One of my objectives in visiting Central America – and particularly Nicaragua – was to attempt to see this tragedy through the eyes of women and children. Upon arriving at the Jarmie Mayer Study Center in Managua, my eyes caught the title of a book on a shelf in the entrance hall: Sandino’s Daughters by Margaret Randall. Having been acquainted with the author’s previous writings, I knew her book would provide me with a clear picture of the extensive involvement of women in the revolution (although I would need to work through her personal ideological bias).
In her account, I saw women from all socioeconomic and religious backgrounds united for one purpose: overthrow of the Somoza regime. The life stories were so engaging that I found myself reading late into the night, even following a full day of exploration in the Nicaraguan countryside. Later, these stories gave insight into the words of Anna Maria Carnoles who, when asked what she wanted most for her two-week-old daughter, quickly responded, “I want her to know that she is a child of Sandino, and I want her to grow up to know all about the revolution.” A further question concerning church revealed she had been a faithful Roman Catholic but now viewed the church as an oppressor.

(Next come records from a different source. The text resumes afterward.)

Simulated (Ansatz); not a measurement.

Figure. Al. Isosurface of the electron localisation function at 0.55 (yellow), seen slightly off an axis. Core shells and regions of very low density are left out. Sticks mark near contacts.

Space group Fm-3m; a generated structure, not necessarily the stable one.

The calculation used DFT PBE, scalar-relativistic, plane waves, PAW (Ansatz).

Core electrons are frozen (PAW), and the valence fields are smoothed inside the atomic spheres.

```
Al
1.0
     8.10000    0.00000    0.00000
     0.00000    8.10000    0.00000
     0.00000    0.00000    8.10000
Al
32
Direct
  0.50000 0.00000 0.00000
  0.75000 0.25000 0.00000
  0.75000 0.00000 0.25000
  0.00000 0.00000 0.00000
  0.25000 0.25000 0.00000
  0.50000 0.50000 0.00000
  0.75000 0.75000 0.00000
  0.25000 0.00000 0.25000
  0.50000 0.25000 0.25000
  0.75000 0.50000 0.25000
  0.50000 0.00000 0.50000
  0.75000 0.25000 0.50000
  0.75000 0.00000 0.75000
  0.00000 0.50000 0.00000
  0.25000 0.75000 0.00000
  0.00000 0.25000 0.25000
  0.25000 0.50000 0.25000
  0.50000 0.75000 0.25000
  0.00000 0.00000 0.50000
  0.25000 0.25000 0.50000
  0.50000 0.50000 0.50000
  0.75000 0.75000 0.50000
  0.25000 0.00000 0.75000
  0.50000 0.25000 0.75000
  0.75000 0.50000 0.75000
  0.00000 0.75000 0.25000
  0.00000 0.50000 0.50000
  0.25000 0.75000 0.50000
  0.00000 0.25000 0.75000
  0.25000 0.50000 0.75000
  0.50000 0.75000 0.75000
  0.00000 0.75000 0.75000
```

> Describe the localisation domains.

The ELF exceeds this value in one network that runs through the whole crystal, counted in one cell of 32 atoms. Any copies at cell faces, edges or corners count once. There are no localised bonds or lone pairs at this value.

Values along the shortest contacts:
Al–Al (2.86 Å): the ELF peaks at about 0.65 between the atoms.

Later that day, a lunch conversation with Rosario, a Health Department official, revealed further conflict. She articulated many of the strides in recent years made by and for women. In their own caucuses, women helped write the post-revolution constitution, which includes statutory equality with men and the right to own property, adopt children, take three months’ maternity leave, earn equal pay, and keep their own checkbooks. One special law even forbids the use of women as sex objects in advertisements.
Were these laws actually enacted and enforced? Rosario answered from her personal life experience. “I am a single parent with three children,” she stated. “My ex-husband is a professor at the university. He believed in the right of women in his head but he couldn’t work it out at home.”
I searched for a response from an evangelical believer. “Maybe these issues aren’t important to them,” I mused. “Perhaps they will be reactionary to the radical feminist and strongly hold to a hierarchical position.” My thoughts rolled on restlessly.
The next afternoon, Rev. Miriam Escorcia quietly entered the dining room. Rev. Escorcia is an ordained Assembly of God pastor and the general coordinator of pastoral work with women for CEPAD, the Nicaraguan Christian development agency. She shared how radical feminists in Nicaragua had organized many affirming and wonderful things for women in their country but had also encouraged them to trade their faith in God for political ideology. On the other hand, North American evangelical missions organizations were telling women to be obedient to macho husbands. Women were being denied their rights within the local church and were suffering much abuse. Coupled with all this were the realities of war.
Miriam realized that women need the comfort, strength and power of Scripture to move out of the dichotomies presented to them. So she began to organize the women into a network of fifteen regional committees. She is now working with approximately ten thousand women from sixty evangelical denominations. Their task is twofold: biblical study and theological training; and promoting mutual aid and assistance for members and community women.
Miriam teaches from a biblical feminist perspective. She begins with a character study of women in Scripture so the women can see God and God’s love and affirmation of them. She follows this with a study of the “troublesome passages” in the New Testament because the radical feminists used them to deny the value of Scripture and the conservative evangelicals used them to justify women’s passivity. When asked if the war and violence had weakened their faith, Rev. Escorcia replied, “We see that the spiritual lives of these women are growing because they are turning to Scripture in response to their own experiences. With the increased aggression again Nicaragua, we have seen the number of women in our program increase.”
She recounts with grief, pain, and anger the many mothers she has supported during their loss of sons and fathers in the war. One such memorial service was for ten young men from the small town of Nueva Guinea in northern Nicaragua, all killed by the contras. “The mothers of the ten are all believers, and some are even deacons in evangelical churches. We need to pray together for peace,” Miriam continued. “Support from North American churches is very important.”
My questions had been answered many times over. Through Miriam Escorcia, I knew biblical feminism in action – and women as image bearers of God.